How CHANEL Bottled the Modern Woman
CHANEL N°5 perfume 1921 Patrimoine de Chanel, Paris ©Chanel
How CHANEL Bottled the Modern Woman
IN PARTNERSHIP WITH CHANEL
By Bonnie Langedijk
Perfume, before CHANEL, was a predictable proposition. Women wore singular notes—jasmine, or rose, or lilac—fragrances that were ornamental, decorative, and utterly without complexity. Then, in 1921, Gabrielle Chanel commissioned perfumer Ernest Beaux to create something entirely different: a scent that would smell like a woman, not like a flower.
Where other fragrances of the era sought to replicate the exact scent of a flower, Chanel demanded abstraction. She wanted, as Julie Deydier, Heritage Manager at CHANEL, explains, "to make an artificial perfume, because for her, the idea of a natural scent that directly evoked flowers was very 19th century. It was the past." In rejecting the floral simplicity expected of women's fragrances, Chanel was rejecting the simplicity expected of women themselves.
Gabrielle Chanel in her suite at the Ritz, Paris. Photo published in "Plaisir de France", April 1939 Crédits :© All Rights Reserved
CHANEL Sample card for No5 perfume, L'ultime refuge de la distinction (The ultimate refuge of elegance) Years 1950 Patrimoine de Chanel, Paris ©Chanel
Breaking the Mold
The vessel itself challenged convention with equal force. Where perfume bottles of the time were ornate, decorative objects, No. 5's container was architectural—sharp, angular, geometric. "Everything about that very first bottle from 1921 is radical," notes Deydier. It marked the debut of CHANEL’s now-iconic monogram, establishing fragrance as a vehicle for innovation rather than mere ornamentation.

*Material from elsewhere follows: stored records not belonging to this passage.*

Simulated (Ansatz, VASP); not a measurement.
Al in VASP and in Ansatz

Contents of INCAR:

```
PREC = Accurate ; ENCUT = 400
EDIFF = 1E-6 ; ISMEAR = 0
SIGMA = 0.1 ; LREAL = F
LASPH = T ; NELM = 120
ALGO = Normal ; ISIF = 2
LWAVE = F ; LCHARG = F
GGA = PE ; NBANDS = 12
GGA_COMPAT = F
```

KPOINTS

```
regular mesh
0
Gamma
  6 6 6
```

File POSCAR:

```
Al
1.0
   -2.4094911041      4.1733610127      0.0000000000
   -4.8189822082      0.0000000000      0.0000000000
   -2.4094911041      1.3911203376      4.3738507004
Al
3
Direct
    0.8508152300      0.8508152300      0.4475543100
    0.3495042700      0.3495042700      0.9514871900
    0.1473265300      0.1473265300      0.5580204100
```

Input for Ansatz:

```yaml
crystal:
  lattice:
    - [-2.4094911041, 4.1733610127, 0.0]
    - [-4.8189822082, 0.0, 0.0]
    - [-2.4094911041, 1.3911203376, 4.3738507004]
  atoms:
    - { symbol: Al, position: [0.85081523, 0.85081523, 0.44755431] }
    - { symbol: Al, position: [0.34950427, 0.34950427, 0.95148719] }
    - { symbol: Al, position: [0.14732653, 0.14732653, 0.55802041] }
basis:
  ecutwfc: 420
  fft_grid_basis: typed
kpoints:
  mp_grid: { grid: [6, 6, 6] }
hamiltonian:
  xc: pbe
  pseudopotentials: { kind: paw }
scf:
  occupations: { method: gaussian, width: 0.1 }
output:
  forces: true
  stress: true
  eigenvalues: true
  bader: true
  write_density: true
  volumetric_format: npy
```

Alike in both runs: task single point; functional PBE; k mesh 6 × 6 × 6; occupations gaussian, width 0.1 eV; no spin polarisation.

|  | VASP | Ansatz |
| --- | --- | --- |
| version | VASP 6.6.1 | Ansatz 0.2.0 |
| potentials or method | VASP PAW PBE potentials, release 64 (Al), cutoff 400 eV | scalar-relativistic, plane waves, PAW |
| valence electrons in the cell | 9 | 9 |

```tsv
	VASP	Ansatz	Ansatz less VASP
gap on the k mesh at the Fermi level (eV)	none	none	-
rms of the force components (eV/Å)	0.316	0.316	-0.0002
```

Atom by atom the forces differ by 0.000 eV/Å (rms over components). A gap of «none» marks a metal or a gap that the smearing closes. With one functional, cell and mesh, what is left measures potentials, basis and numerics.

Chanel understood that scent operates beyond the physical realm. It carries memory, intention, and most importantly, authority. As Deydier observes, Chanel "constructed a perfume the way you construct a garment." The result was something unprecedented: a fragrance that functioned as cultural authorship, allowing women to announce their complexity rather than apologize for it.
The Cultural Architecture of Revolution
Back in 1921, Chanel's cultural instincts were as sharp as her aesthetic ones. "The world she lived in during the 1920s was vibrant. She was connected to artists. We know, for instance, that she hosted grand parties at 31 rue Cambon, with all the most avant-garde artists of the time in attendance," shares Deydier. These soiréés were about networking but also cultural positioning. "After the First World War, a new chapter needed to be written and she was part of that avant-garde reinventing the world." The perfume became an extension of this cultural mission, ushering in a new era where women could be as complex and sophisticated as any artistic creation.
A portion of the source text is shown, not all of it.